Posted on December 16, 2025December 17, 2025 By admin No Comments on Cree Cicchino — Queens-bred spark with a new name
Scream Queens & Their Directors

She grew up in Glendale, Queens, where the sidewalks teach you faster than school does. Queens doesn’t hand out mystique. It hands out noise, elbow room, and the understanding that if you want something, you better learn to claim your space without begging. Cree Cicchino came out of that—half Ecuadorian, half Italian, a twin sister beside her like a built-in mirror, like life saying, here’s another version of you—figure out who you are anyway.

She started dancing at four, which is what a lot of kids do before they learn the world has teeth. Dance is the first discipline that looks like fun until you realize it’s repetition dressed up as music. It teaches you posture and timing and how to take correction without crying in public. It also teaches you how to perform joy on command—smile through the ache, hit the beat, make it look effortless. Those are acting lessons before anyone calls them acting lessons.

Her mother put her in acting classes around eleven or twelve, and something clicked. Not the “I want to be famous” kind of click. More like: this is a place where my energy makes sense. Some kids shrink as they get older. Cree leaned in. And once she did, the machine noticed.

At thirteen, she landed the kind of role that changes a childhood: lead on a Nickelodeon series. Game Shakers. Babe. A big character, bright and fast and fearless, the kind of comedic engine a show depends on. Nickelodeon comedy is a particular sport—it’s precision chaos. You’ve got to be loud without being sloppy, funny without dragging the scene down, animated without tipping into cartoon. It’s harder than it looks, and it’s work that teaches you stamina. Multi-season television teaches you how to show up even when you’re tired, even when you’re growing up too fast, even when your voice and body are changing and the camera is still expecting the same kid.

From 2015 to 2019, that show ran, and she grew up in public in the harmless way people call “harmless” because it’s on a kids’ channel. But growing up on camera is never harmless. It’s a trade. You get opportunity and a paycheck and recognition, and you give up the luxury of being invisible while you become yourself.

When the Nickelodeon chapter ended, she didn’t get stuck there. A lot of young actors get trapped in the role people first loved them for. Cree pivoted—quietly, steadily—into streaming work. Netflix cast her as Marisol Fuentes on Mr. Iglesias, a comedy with a different rhythm than kids’ TV. Still funny, still warm, but with more adult timing, more grounded scenes, more room for characters to breathe. The transition matters. It says she wasn’t just a one-note kid performer. She could adjust to a new tempo.

Then came The Sleepover, another Netflix project, where she played Mim—best friend energy, loyal, quick, present. Not the lead, but the kind of role that gives a story oxygen. Supporting roles are where you learn humility as a craft. You can’t hog the spotlight. You have to make the lead look better without disappearing. Good actors treat that as an art form.
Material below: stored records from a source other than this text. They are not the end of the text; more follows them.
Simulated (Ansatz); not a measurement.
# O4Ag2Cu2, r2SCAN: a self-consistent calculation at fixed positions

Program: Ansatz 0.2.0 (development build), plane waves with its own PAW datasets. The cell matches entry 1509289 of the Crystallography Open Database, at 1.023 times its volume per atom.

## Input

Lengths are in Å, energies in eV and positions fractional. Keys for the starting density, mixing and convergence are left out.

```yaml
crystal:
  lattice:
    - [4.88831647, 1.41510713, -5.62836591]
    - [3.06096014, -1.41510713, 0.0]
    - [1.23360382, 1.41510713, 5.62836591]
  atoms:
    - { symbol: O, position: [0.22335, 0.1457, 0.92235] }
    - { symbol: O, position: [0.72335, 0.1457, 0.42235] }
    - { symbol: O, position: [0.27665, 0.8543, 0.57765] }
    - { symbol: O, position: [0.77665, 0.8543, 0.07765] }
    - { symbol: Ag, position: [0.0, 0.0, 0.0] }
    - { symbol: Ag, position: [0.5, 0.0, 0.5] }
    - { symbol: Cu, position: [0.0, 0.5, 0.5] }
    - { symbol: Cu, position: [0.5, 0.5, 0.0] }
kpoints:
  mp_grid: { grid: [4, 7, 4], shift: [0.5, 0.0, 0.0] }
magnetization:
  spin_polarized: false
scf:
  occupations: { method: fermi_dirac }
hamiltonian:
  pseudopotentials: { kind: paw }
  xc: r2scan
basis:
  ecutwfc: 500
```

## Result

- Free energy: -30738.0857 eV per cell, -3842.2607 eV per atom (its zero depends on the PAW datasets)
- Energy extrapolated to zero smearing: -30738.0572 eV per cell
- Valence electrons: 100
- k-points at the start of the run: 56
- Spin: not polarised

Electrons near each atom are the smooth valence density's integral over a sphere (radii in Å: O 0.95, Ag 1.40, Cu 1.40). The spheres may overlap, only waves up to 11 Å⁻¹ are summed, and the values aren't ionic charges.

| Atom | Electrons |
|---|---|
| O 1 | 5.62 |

She also stepped into the wider, shinier orbit with And Just Like That…, landing a role in a franchise that arrives with its own cultural luggage—expectations, opinions, nostalgia, the whole messy parade. That’s another kind of test: can you enter an established world without looking like a guest star who wandered onto the wrong set?

But the real signal flare—the one that tells you she’s serious about the next phase—was Turtles All the Way Down in 2024. Daisy Ramirez. A character from a story that isn’t about punchlines or cuteness. It’s tender, anxious, intimate. It asks for restraint. It asks for a kind of honesty that kids’ TV rarely requires. And Cree held her own in that space, which is where a lot of former child actors either level up or get exposed.

Right before that release, she made a choice that seems small until you understand what it means in this industry: she decided to go mononymous. Just “Cree.” Not because it’s trendy—because it felt right. Because it felt like stepping into a new skin. When she described it as a “new era,” it wasn’t marketing talk. It sounded like someone claiming adulthood on her own terms, deciding how she wants to be addressed in a business that’s always trying to name you for its convenience.

A name is not just a label. It’s ownership.

And ownership is the whole fight for actors who start young. Your face belongs to the audience. Your old clips live forever. Your childhood character becomes a ghost people keep dragging into your present. Going by “Cree” is a way of drawing a line: I’m still me, but I’m not that kid anymore.

Her background—Queens, Ecuadorian and Italian roots, dance discipline, twin dynamics—feeds into the persona people see: sharp, bright, quick on her feet. But what’s more interesting is the way she’s moved: Nickelodeon to Netflix to prestige-adjacent adaptation work. That’s a ladder a lot of people try to climb and fall off of halfway up.

Cree’s career so far feels like a controlled burn rather than a wildfire. No frantic grabbing. No desperate reinvention. Just steady expansion—each job teaching her a new muscle: comedy timing, ensemble balance, film restraint, franchise pressure.

And somewhere in all of it is the quiet truth: the hardest part isn’t getting cast at thirteen. The hardest part is still being here when you’re twenty-two, with your own choices intact, with your voice still yours, with the confidence to say, call me Cree.

Queens kids know something the industry forgets:

You don’t become yourself once.
You become yourself over and over again.

And she’s doing it—one role, one pivot, one clean decision at a time.